02/20/2026
Look at that light shining and that blue sky!  I am leaving my Networking group where I get to talk about my business every week 🌞
This week I shared about where the seed was planted for Lighting The Way🌀.  The timing was in alignment for February 2026.
The story goes…30 years ago in February, my dad entered hospice. The next few months I experienced for the first time real authenticity. I learned that everyone grieves differently. I learned how to guide a person through calming the body down and the mind down.
We felt grief and love, told stories and experienced the spiritual nature of death. It was the most real situation for his last few months.
After he died, I got pretty sick for a while. Turns out I was grieving and my body was expressing it. I’m pretty sure I cried every day for two years. This was unexpected.
I didn’t have grief support then. I didn’t know it could benefit me. Now I know differently. I wish that in our world we had been taught about grief and about productive ways for walking through it. And I wish I had been taught about the things we do so we don’t have to feel our feelings.
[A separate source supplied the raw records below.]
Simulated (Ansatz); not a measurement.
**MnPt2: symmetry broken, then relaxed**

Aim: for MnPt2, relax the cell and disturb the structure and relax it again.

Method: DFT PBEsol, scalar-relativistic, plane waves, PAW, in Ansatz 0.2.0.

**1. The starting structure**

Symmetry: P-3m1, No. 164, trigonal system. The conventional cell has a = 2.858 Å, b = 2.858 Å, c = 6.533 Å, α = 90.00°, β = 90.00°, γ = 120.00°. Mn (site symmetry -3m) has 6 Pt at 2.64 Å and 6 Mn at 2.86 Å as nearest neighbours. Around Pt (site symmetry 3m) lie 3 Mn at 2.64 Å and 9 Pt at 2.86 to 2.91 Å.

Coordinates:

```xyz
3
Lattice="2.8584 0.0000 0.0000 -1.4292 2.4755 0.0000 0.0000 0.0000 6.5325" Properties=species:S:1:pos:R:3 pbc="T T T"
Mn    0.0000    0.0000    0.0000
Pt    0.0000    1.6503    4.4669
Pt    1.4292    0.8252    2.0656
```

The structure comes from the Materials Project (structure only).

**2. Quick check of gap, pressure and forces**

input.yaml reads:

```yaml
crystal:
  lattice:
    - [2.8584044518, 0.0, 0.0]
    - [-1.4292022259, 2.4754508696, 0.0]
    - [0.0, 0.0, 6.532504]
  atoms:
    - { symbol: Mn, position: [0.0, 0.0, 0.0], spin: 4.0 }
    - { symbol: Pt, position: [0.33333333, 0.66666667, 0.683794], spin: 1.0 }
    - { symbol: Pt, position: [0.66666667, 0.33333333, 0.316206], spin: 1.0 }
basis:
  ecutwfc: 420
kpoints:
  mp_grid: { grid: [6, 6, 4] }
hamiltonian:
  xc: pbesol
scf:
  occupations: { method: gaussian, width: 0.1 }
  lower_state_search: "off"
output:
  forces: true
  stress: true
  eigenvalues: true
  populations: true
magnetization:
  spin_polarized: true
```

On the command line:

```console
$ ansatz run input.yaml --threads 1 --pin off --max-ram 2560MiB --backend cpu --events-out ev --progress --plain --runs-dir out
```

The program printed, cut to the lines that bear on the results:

And even more than that I wish I had known how I could have processed my own emotions in my own time so that I could become complete with the pain. 
I know better now and because of my dad, I became certified as a Grief Recovery Specialist. I get the privilege of working with clients through their pain. And I know that the client always has profound experiences working through their loss. 
This post was written to honor and to memorialize the last 30 years.
If you have a story to share, I would love to hear it. You could leave a comment or send a message.
In honor of my dad, I don’t keep it a secret that feeling grief is not shameful. Grief doesn’t just go away, it buries in the body until we’re ready to process it. And it affects us ongoing until we do. 
And I don’t shy away from making the offer to support the person who is grieving. I honor the much younger woman whose dad died 30 years ago. And I honor you, the person who is still carrying unresolved grief. I matter, you matter. Grief matters.